Release departments from "functional silos"

Dear Joan:
Our credit union has been in business for over 50 years and we pride ourselves on building a strong relationship with the members we serve. I have been an employee for over 10 years and a manager for 5 years.

Although it probably isn't visible to the members, the managers have noticed some increase in the breakdown of communications between departments. For example, the other day, one of the managers overheard a group of tellers talking in the hall about some of the back office people. When the manager approached, all the talking stopped.

The managers have also noticed a lot more complaints about other departments not being cooperative. When errors are pointed out or performance is discussed, employees typically blame someone else.

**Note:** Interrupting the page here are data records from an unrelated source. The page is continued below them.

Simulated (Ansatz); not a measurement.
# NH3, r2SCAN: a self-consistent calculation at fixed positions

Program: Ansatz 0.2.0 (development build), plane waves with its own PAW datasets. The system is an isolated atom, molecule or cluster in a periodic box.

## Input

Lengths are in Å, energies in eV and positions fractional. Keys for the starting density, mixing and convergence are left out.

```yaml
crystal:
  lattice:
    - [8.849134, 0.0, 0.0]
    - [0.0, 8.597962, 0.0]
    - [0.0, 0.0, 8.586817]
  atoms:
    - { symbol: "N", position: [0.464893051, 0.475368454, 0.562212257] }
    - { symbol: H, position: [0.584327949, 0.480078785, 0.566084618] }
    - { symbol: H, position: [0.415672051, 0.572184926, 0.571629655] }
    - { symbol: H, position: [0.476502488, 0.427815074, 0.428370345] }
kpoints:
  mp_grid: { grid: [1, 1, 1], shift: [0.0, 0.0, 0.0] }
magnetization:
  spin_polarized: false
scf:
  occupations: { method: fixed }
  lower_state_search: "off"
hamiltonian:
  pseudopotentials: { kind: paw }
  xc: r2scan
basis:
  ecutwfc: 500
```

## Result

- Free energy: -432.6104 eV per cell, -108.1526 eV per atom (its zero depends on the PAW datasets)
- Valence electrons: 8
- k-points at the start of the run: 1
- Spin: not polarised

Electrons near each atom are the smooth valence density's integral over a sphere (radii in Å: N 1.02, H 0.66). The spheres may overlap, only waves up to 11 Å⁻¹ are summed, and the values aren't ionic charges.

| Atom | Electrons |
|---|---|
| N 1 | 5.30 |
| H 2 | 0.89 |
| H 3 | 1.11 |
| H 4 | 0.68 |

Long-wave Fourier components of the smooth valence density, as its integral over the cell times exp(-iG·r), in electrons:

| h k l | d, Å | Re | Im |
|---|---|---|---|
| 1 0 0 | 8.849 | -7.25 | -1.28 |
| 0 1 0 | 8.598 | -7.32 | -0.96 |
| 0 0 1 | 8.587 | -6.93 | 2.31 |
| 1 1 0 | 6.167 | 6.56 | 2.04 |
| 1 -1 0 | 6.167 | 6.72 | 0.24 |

At a staff meeting of managers, we decided to discuss the situation with our respective departments. The front line people with the most member contact complained that the bookkeepers weren't fast enough. They also said they felt "put down" and unappreciated by the back office people.

The bookkeeper and some of the other office staff were frustrated by the way tellers turned in their paperwork. They described some of the front line people as "slack" or "lazy" because they were making so many errors. They said the tellers weren't dedicated and just didn't give the right attention to their work.

Now the managers are undecided about how to address these concerns. Some feel that we should call a meeting and explain that they just have to work together better. Other mangers think that's a bad idea. What do you think?

Answer:
Although it may seem like the logical thing to do, calling a meeting of both groups to tell them to get along better might backfire. Here's why: you're assuming that the problem is caused by lack of cooperation. Based on the consulting I've done with many similar organizations, I think the cause of the problem is more complex than that. If you call them together they may feel resentful because they could perceive that you're scolding them like children.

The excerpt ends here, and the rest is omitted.